It is a really wonderful thing to get to know students in class and then to get to know them on that other level as intense competitors in athletics. By the way, I feel the same way about seeing my students in theater, musical and dance events.

I’ve been playing in the faculty/staff basketball game for more than 30 years. We play twice a week (Tuesdays and Fridays) every week, year round except between Christmas and New Year. We have a dedicated group of faculty, staff, coaches and administrators who have really gotten to know each other well on the court. We even try to adjust our teaching and meeting schedules so as not to conflict with our game. Some people I play with, I would never have known so well or at all. Mainly because of longevity, I am co-commissioner of NoonTimeHoops, along with Brian Gibson (systems manager for IT.) One amazing thing is how accommodating the Athletics Department is to our game. We are allowed to play on the main wooden floor even during basketball season when the floor is in great demand for practices.

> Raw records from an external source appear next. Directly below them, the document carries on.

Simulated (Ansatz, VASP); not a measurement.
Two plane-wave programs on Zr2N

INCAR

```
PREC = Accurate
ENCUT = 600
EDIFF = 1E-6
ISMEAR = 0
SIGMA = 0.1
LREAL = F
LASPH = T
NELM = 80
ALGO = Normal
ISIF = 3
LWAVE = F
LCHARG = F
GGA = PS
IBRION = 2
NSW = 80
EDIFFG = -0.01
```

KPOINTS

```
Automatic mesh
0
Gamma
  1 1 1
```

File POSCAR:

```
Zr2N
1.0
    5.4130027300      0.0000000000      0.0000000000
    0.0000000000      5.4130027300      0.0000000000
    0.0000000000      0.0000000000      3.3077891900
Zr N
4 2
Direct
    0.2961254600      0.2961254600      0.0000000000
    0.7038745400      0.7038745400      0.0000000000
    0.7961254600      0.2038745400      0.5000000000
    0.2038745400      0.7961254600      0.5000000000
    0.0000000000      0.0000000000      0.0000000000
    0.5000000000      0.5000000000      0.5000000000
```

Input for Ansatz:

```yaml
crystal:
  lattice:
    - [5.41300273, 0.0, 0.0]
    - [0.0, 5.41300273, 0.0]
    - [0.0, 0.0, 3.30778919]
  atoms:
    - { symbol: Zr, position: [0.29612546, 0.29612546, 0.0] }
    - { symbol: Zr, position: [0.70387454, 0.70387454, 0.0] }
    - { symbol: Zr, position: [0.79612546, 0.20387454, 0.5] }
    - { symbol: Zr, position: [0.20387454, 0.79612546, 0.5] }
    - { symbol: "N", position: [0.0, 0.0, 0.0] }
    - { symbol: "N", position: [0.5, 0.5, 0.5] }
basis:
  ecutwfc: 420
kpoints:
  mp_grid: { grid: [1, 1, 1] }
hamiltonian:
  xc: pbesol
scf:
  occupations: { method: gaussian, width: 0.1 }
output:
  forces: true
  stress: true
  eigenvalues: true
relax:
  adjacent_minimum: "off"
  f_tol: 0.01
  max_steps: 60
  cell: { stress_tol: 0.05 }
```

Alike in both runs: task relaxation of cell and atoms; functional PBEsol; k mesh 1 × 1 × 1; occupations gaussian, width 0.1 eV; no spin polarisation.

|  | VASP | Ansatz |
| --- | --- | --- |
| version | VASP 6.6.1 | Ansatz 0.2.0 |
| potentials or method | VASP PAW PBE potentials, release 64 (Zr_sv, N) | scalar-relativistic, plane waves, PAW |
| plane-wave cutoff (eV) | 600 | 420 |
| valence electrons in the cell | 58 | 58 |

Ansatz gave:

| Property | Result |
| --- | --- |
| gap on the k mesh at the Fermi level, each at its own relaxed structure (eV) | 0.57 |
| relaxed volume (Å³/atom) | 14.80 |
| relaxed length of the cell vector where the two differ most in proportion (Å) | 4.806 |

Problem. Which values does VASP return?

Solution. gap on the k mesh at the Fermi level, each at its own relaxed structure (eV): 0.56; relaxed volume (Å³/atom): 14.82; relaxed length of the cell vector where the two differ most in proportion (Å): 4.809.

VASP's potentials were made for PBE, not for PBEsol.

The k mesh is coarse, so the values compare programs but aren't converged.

I’ve had plenty of time to think about why I love team sports and why I love being on a team. I don’t think I have the usual reasons. I am not especially athletic (not fast, coordinated or skillful). What I have is a pretty good (theoretical) game inside my head. And the combinatorics of basketball are on a manageable level for me: only five players against five others and sometimes fewer if we play half court. For an hour and a half, twice a week there are only nine other people in the universe and they are doing a set of fairly predictable, interesting things. It really takes my mind off the more complicated real world. It’s like a reset.”